This repository contains scripts for scraping artist and artwork information from WikiArt using Selenium. The dataset generated from these scripts includes detailed information about artists and their artworks. Wikipedia expanded data is from kaggle as a basic list of artists to extract.
Author: Yangyu Wang
Date: January 18, 2025
This Jupyter notebook contains the code for scraping artist information and their artworks from WikiArt. The main steps include:
- Generating artist names from an existing dataset.
- Opening Firefox using Selenium WebDriver.
- Extracting artist information and artworks.
- Saving the extracted data into CSV files.
- Re-scraping for not found items.
- Results see artist_data_new.csv
- Results see artist_artwork.csv
This Jupyter notebook focuses on scraping detailed information about artworks from WikiArt. The main steps include:
- Extracting artwork information from provided URLs.
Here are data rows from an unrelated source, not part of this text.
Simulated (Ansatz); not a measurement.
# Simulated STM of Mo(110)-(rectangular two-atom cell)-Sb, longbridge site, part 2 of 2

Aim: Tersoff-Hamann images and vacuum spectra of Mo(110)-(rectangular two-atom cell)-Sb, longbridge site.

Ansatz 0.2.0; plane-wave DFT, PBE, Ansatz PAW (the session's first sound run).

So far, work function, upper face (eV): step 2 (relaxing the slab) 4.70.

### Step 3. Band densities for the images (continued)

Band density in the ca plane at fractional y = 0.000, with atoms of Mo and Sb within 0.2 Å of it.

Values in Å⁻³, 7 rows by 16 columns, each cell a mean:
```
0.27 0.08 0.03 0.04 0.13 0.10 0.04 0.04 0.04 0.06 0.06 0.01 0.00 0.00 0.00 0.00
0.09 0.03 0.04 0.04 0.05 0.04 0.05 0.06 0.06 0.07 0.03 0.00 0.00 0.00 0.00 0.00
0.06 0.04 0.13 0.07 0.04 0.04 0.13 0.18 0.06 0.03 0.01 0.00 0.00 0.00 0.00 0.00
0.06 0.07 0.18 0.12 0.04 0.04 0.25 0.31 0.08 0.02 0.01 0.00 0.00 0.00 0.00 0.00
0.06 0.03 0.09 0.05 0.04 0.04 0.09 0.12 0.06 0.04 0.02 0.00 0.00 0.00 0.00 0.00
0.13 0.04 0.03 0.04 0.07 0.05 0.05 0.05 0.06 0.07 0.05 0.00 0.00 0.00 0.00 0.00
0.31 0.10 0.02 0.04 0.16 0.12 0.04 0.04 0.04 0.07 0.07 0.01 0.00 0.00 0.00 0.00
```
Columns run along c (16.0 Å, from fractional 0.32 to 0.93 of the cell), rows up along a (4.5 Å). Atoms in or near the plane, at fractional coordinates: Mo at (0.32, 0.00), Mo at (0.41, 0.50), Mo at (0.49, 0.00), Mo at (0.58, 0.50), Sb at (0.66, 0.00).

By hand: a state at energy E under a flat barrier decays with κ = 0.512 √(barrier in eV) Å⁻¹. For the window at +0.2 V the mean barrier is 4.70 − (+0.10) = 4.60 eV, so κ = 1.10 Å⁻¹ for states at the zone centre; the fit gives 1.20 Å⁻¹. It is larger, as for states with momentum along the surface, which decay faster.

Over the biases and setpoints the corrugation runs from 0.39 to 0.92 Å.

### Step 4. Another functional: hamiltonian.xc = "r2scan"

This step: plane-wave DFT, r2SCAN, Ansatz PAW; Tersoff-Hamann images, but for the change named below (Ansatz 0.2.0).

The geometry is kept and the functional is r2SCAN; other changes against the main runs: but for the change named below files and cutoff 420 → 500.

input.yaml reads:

- Handling previously found and unfound URLs.
- Saving the extracted data into CSV files.
- Results see artwork_data_image_done.csv
- Merged version see artwork_data_merged.csv
This Jupyter notebook is designed for scraping art images using the Requests library. The main steps include:
- Loading artwork data from a CSV file.
- Renaming columns for consistency.
- Saving the modified data to a new CSV file.
- Listing files in the target directory.
- Downloading images using the
img2datasetlibrary. - Displaying an example of the scraped images.
- Results see Wikiart Images
This Jupyter notebook is dedicated to scraping artist information from Wikipedia. The main steps include:
- Loading artist data from a CSV file.
- Defining a function to scrape Wikipedia pages.
- Iterating through the list of artist URLs.
- Handling errors and saving the scraped data into HTML and TXT files.
- Results see artist_wikipedia_content
The dataset generated from these scripts includes:
- artist_data_new.csv: Contains detailed information about artists.
- artist_artwork.csv: Contains information about artworks associated with artists.
- artwork_data_all.csv: Contains detailed information about individual artworks.
- Wikiart Images: Contains all of the image data and their links to artwork_data_all.csv.
- artist_wikipedia_content: Contains text files of artist Wikipedia pages.
- Python 3.10.0
- uv
You can use uv sync after installation of uv, to syncronize all the requirements of the scraping. For jupyter notebook, please use the .venv generated by uv.
- The scraping process may take a significant amount of time due to the large number of artists and artworks.
- Ensure that the Geckodriver version is compatible with the installed Firefox version.